I stated in an Anacrusis LJ feed comment-thread, last week, that Memento had more structural influence on my writing than basically anything ever. I realized later that that’s not exactly true; it did have a lot of influence, but before I saw Memento I was reading Margaret Atwood. Cat’s Eye, The Blind Assassin, Oryx and Crake and Lady Oracle are all shuffle-structured books, although they tend to start at middle / beginning and finish at end / middle (whereas Memento starts at the beginning / end and ends at middle / middle). Orson Scott Card does a lot of shuffling within the corpus of The Worthing Saga, too; I actually read that in high school, so I guess it was really my first exposure to the style.
Of course, that’s omitting the randomly jumbled reruns of cartoons I watched as a kid, which seemed to come from different seasons at random–not that Thundercats drove a terribly epic tale, but the cast (to my perception) did expand and shrink on a daily basis. They weren’t doing it on purpose, though.

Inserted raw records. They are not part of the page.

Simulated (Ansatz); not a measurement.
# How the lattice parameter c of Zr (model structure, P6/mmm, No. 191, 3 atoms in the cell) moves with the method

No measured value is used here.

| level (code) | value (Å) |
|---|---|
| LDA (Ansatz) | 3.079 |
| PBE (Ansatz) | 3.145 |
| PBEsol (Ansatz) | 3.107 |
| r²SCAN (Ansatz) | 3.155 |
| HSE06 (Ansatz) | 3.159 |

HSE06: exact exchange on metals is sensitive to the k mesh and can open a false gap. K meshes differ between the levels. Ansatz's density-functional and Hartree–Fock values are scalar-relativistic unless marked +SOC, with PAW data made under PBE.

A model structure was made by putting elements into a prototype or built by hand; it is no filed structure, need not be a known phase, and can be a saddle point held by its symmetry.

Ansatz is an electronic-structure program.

I’m not sure what single factor determines my fascination with these stories. My borderline ADD is certainly involved, which doesn’t imply a negative context: there’s something important and powerful about screwing with linearity, about building a narrative out of noncontiguous events. It makes individual elements of a story stronger, for one thing; there’s no room for laziness when every page has to give you something to take back to the larger structure. (Note that this is also one of the big reasons I like word-count fiction so much.)